Most of the time, they’re harmless. Innocuous, really. They tumble along, minding their own business, not hurting anybody. But every once in a while–BOOM!
“They” are asteroids, and when they go boom, it’s because they’ve run into something. When that something is Earth…well, you’ve got trouble with a capital T, and that rhymes with E, and that stands for “extinction.” Probably, 65 million years ago, of the dinosaurs; possibly, next time, of us.
Asteroids are rocky and/or metallic objects that orbit the Sun, just like the Earth does, but are too small to be considered planets. They’re also known as “minor planets.” They can be as small as a pebble or as large as Ceres, which has a diameter of 1000 kilometres. (There are actually quite a few very large ones; we’ve found 16 with a diameter of 240 kilometres are greater.)
The majority of the asteroids in the Solar System orbit in the main asteroid belt, between the orbits of Mars and Jupiter, but they’ve been found from inside Earth’s orbit to outside Saturn. Worse, many of them have highly eccentric orbits that cause them to cross Earth’s orbit from time to time. Occasionally, an earth-crossing asteroid and Earth happen to be in the same place at the same time–and then, BOOM!

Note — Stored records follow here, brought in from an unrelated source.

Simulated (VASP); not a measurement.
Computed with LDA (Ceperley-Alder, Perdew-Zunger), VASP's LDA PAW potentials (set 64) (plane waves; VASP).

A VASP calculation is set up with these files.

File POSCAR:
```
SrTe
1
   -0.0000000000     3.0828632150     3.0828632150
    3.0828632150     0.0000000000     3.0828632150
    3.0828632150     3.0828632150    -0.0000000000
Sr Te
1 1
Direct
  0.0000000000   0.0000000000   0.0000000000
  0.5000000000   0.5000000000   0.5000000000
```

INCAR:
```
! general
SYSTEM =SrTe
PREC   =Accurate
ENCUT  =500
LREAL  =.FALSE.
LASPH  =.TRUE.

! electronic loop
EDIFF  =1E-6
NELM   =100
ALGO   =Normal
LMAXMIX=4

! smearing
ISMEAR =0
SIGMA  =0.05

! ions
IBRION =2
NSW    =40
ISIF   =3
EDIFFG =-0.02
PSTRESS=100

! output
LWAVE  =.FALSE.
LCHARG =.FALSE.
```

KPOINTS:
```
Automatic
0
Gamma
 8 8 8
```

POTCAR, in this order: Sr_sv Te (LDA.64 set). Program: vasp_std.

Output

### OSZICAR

How did asteroids end up littering the Solar System in the first place? A popular theory at one time was that the asteroid belt was the remnants of a planet that was somehow shattered. (1930s and ’40s science fiction had great fun with this theme, with intrepid space explorers sometimes discovering the remnants of a great civilization among the fragments.) However, it’s generally thought now that asteroids are simply material that, during the formation of the Solar System, never coalesced into a planet. There’s just not enough of it: if the estimated total mass of all the asteroids was gathered into a single object, that object would be less than 1500 kilometres across–less than half the diameter of the Moon.
Most of what we know about asteroids comes from the ones that have hit the Earth–small ones, fortunately. An asteroid on a collision course with Earth is known as a meteoroid, or, more popularly, a meteor. Most meteors are very small and burn up in the atmosphere, but a few survive their fiery descent to impact the Earth. Meteors that survive are called meteorites.
Of all the meteorites examined, 92.8 are composed of pretty ordinary stone, 5.7 percent are composed of iron and nickel, and the rest are a mixture of the stone, iron and nickel. Presumably, this holds true for asteroids in general.
Small meteors and meteorites cause a spectacular streak of light through the atmosphere and occasionally minor damage on the ground. But what happens when a large meteorite hits the ground?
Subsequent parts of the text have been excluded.